Russia once again topped the international ranking of countries with the highest percentage of women in senior business roles, with 45% of senior management positions held by women.
Russia is followed by the Philippines and Lithuania, according to a report published Tuesday by US-based accounting firm Grant Thornton.
At the bottom of the list is Japan, where only 7% of senior leadership positions are filled by women. Economic powerhouses Germany and India also continue to lag, with 15% and 16% of senior management positions filled by women, respectively.
The US finds itself in the bottom third of nations for women in leadership roles, at a dismal 23% in a year when many pundits expect the country to break the glass ceiling in the race for the presidency.
Erica O’Malley, a managing partner with Grant Thornton, observed that in the US "about a third of businesses have no women in senior-business roles at all, these businesses have no female input into executive decisions."
Interestingly, Grant Thornton attributes the lack of equity not to hiring decisions, but rather to the personality preferences of women.
"This poor performance seems to be at least partly a result of entrenched societal norms," said Grant Thornton LLP in a statement. "In the UK and US in particular, there are still plentiful examples of a ‘command and control’ approach to leadership which is not necessarily attractive to women."

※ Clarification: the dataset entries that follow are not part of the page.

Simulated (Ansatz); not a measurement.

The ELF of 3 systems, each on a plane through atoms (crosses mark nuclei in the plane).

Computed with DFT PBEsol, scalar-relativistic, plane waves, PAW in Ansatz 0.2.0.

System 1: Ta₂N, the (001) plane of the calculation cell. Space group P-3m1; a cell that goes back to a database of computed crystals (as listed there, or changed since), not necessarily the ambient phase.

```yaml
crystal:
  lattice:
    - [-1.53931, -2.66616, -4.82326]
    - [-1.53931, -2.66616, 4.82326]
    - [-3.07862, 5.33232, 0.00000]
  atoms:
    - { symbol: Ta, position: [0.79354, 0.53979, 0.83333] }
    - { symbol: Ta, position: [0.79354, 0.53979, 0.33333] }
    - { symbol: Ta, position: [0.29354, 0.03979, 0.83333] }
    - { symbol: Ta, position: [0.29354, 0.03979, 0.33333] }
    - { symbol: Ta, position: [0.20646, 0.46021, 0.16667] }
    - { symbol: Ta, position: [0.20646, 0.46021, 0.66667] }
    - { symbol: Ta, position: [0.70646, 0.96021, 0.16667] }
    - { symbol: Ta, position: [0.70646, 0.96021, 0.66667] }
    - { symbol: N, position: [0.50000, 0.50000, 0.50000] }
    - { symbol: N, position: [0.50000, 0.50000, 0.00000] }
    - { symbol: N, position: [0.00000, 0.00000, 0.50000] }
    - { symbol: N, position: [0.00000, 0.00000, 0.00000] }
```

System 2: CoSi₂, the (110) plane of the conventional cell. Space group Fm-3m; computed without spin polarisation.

While the report asserts that women have a seeming immune reaction to higher pay and calling the shots in the Western world, it also moves to degrade the progress in advancing equality made by Russia. "Russia and Eastern European countries owed some of their diversity to the legacy of communism," it states.
Although the report shockingly asserts that gender equality is somehow antithetical to Western neoliberal capitalism, there is positive news worldwide for gender equality. In 2015 women only held 22% of senior management positions, worldwide. This year there was a sharp 10% growth in the female management rates such that today women hold 25% of leadership roles.